AUKUS: The Driving Force Behind Nuclear Propulsion in the Pacific
Has Australia taken over as the preferred U.S. ally in the Pacific?
In its first comment on the new AUKUS partnership, The Economist said it represents the shifting of geopolitical tectonic plates. The defence implications for Australia and the regional and global geopolitical ramifications have been extensively covered by many security analysts and will continue to preoccupy them for some time yet. This article has the more modest aim of situating AUKUS in the plethora of groupings jostling to manage regional affairs.
The events of World War II forced home the recognition for Australia and New Zealand that the sun was about to set on the British Empire. Britain would steadily retreat inwards and could no longer ensure their security by dominating the seas around them. ANZUS embedded deepening military ties and arrangements between the three partner countries until the mid-1980s when, forced by Washington to choose between anti-nuclear sentiments and the reality of an alliance that had nuclear deterrence at its core, Wellington reluctantly parted company. That drew Australia into an even tighter military embrace of the US.
AUKUS is both a strategic bet on a fundamental reorientation of American attention and resources from the North Atlantic to the Indo-Pacific as the emerging theatre of geopolitical contest and a step-change in Australia’s military capability to bolster the other two allies’ military footprints in the region. It creates a new subgroup within the Five Eyes arrangement on intelligence sharing, elevating Australia above Canada and New Zealand as a privileged defence ally of the US and the UK.
AUKUS is both an acknowledgment of and a concession to the loss of US strategic primacy. It also relocates post-Brexit ‘Global Britain’ in the Indo-Pacific. Former Australian foreign minister Alexander Downer writes that the Anglo-American decision to help Australia develop nuclear-powered submarines is a substantial contribution ‘to the stability of a balanced Indo-Pacific region’.
Australia, Japan and the US were drawn to the ‘Indo-Pacific’ conceptual frame as a convenient analytical tool to incorporate India in a strategic construct that integrates geography, the ‘free and open’ principle and democratic values. The deep-seated reluctance of India and Japan to be drawn into an overtly anti-China collective defence arrangement, combined with the worsening maritime security environment around the Indo-Pacific, has prompted Australia to bet the house once again on joined-at-the-hip arrangements with its historical and post-1945 great and powerful protectors.
This means that India and Japan—the latter a US treaty ally—will need to reassess the relevance and importance of the Quadrilateral Security Dialogue forum of the four major Indo-Pacific democracies. The AUKUS announcement came on the eve of the first-ever in-person Quad leaders’ summit in Washington. At one level, the concrete evidence of a strengthened US commitment to the Indo-Pacific will be welcomed by India—the country left most exposed by the abrupt and chaotic US exit from Afghanistan if Taliban 2.0 revert to exporting terrorism—and Japan. The Indo-Pacific’s vast maritime space is the Quad’s origin and main focus of attention. The four navies are therefore at the heart of the forum.

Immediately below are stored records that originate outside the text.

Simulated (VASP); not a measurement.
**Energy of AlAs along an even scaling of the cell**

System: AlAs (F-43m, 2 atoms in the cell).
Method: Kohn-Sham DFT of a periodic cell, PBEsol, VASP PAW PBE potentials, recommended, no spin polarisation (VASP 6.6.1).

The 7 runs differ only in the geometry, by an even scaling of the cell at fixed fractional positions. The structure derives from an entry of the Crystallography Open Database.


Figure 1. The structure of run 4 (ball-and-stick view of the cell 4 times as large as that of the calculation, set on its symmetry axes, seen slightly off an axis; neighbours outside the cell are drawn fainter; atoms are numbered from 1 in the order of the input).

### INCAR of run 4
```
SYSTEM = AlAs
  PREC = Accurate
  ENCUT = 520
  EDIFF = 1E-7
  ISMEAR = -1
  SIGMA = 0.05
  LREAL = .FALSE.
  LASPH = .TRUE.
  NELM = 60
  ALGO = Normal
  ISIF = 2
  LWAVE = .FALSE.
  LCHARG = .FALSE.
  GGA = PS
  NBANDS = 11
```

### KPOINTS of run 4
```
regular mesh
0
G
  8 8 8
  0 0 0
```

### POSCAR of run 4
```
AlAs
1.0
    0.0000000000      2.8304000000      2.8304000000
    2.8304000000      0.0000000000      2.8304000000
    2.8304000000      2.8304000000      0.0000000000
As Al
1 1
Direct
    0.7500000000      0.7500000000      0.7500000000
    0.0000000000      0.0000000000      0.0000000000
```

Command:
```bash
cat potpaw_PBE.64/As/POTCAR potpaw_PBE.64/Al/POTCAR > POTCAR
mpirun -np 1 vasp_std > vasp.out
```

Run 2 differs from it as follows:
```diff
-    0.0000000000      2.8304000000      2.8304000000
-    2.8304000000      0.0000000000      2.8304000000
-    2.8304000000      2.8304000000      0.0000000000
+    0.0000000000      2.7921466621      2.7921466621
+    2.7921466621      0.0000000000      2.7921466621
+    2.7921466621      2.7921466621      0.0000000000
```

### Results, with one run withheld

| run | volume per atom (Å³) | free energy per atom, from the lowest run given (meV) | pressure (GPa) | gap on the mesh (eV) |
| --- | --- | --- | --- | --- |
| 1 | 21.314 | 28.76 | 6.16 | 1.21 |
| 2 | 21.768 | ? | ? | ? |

Unless Japan embraces nuclear propulsion, will the other three navies form a de facto subgroup within the Quad? Also, seeing as how we are talking about the Indo-Pacific, was any consideration given to including India in the new constellation, not least to soften the optics of three Anglosphere leaders proclaiming their intention to take charge of Asian affairs?
France is the only European nuclear power with territorial interests in the Pacific. The recalled and now restored French ambassador to the US, Philippe Etienne, says that ‘much more’ than a business deal, the cancelled French submarine contract with Australia was ‘an essential part of our Indo-Pacific strategy and engagement’. As advisory council member of the French–Australian Chamber of Commerce and Industry Zoe McKenzie points out, France viewed the 50-year naval partnership as a much broader ‘strategic play: a skin-in-the-game investment in the Indo-Pacific but, equally, an elevation of the Australian market to a level it had never been granted by a European economy’.
With France furious at its perceived shabby treatment and its continuing strategic interest in the region, the development could be an opportunity for Paris to reroute its regional engagement through New Delhi and Tokyo rather than Canberra. That may be especially attractive to India, which has steadily deepened its relationship with France over several decades, including major defence purchases for the Indian navy and air force. Historical connections notwithstanding, France not Britain is India’s most important partner in Europe and the gateway to India’s engagement with the continent. There would be a certain symmetry to a reciprocal India bridge for French strategic engagement with the Indo-Pacific.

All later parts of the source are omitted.